Thirdly, I began to recognize how powerful touch had once been in my life and the thought of not knowing when or if that was in the near future was daunting, so I decided to start scheduling a regular massage every 4-6 weeks or so. It doesn’t have to be a five star spa – most local gyms have a masseuse available.
I finally started to feel like I was gaining some control back in my life and we were all going to be okay and headed on the right track. Fresh air and movement have always been a good combination and I wasn’t getting enough of either so I committed to walking a few times a week. Some days it was all I could do to get my sneakers on, laced up, and make it to a local bench, but that was what I needed at the time. A change of scenery can give you a different perspective.

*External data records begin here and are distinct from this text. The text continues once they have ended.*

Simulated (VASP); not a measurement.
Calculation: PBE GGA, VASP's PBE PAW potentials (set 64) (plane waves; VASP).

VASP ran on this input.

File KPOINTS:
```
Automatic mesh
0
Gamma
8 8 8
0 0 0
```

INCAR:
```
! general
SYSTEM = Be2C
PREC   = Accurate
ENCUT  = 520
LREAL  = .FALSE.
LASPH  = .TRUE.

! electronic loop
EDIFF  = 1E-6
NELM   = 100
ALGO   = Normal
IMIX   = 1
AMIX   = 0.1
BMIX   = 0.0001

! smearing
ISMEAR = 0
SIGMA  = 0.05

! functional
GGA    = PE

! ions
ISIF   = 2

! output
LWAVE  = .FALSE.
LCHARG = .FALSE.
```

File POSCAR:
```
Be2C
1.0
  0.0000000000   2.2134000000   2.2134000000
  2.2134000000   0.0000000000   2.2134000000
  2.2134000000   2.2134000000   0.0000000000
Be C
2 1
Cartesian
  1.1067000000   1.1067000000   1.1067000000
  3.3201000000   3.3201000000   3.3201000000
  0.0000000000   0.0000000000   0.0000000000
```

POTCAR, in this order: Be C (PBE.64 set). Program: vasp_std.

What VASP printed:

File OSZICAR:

Lastly, just being in the moment without getting ahead of yourself is important. I know there are many clichés that you will hear about life after divorce, but listen to them and hang on to the ones that apply. Some examples of ones that were helpful for me were “this too shall pass” or “one day at a time” or even sometimes “one minute at a time” or “every cloud has a silver lining.” Make them your mantra – you will need it at times.
Taking care of your physical needs is just as important as your emotional needs and that can be difficult during this transition, so going into auto pilot is okay if you have things set in place. It does get easier, you will feel complete again – it just takes time and remember to go easy on yourself. Life after divorce is not easy, but it’s not impossible.